This January, the Center for Curatorial Leadership (CCL) welcomed its twelfth class of Fellows to New York City for the beginning of their five-month Fellowship. Over the two-week intensive, they received instruction from Columbia Business School professors and met with leaders in the field, delving into different approaches to leadership in the cultural sector.

Fellows joined the cohort from a wide range of institutions, including university art museums, contemporary art spaces, regional art centers, and both culturally-specific and encyclopedic institutions. The diversity of institutional type informed and enriched conversations over the two weeks on a range of issues, including the social responsibility of institutions, collection building, and inclusive audience engagement. Fellows foregrounded the range of issues in discussions with museum directors, heads of foundations, fellow curators, collectors, and trustees, their varying institutional contexts providing a range of approaches to understanding leadership in addressing issues facing the field. The Columbia Business School curriculum, developed each year in concert with CCL to be responsive to current topics in the field, provided instruction in responsible leadership and moral governance, leading change, managerial accounting, negotiations, and organizational alignment, among other topics. Self-knowledge and reflection is an important theme in the January portion of the Fellowship, and coursework allowed the Fellows to better understand their own modes of leadership. 

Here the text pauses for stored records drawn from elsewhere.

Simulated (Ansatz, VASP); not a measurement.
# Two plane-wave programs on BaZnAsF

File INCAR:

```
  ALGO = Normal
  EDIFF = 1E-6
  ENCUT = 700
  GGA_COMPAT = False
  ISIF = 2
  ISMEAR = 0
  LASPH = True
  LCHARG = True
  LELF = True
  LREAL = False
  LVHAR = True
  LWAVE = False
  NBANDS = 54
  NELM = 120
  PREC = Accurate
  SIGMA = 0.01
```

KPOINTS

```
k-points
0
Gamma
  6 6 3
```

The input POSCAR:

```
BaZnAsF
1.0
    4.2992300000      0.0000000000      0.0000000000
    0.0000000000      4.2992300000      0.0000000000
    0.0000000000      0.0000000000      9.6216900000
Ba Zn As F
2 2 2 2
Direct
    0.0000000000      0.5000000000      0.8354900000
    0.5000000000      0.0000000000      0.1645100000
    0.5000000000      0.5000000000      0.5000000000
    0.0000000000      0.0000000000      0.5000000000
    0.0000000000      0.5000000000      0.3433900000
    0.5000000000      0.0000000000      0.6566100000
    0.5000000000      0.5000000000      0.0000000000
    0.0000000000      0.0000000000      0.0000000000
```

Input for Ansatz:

Following the conclusion of the CCL Fellowship January intensive, Fellows returned to their home institutions where they continue work on their Diversity Mentoring Initiatives and Organizational Impact Plans, and will complete week-long residencies with museum directors around the country. The Fellows will reconvene in May for the concluding week of the CCL Fellowship program to share their progress and build upon the conversations that began in January.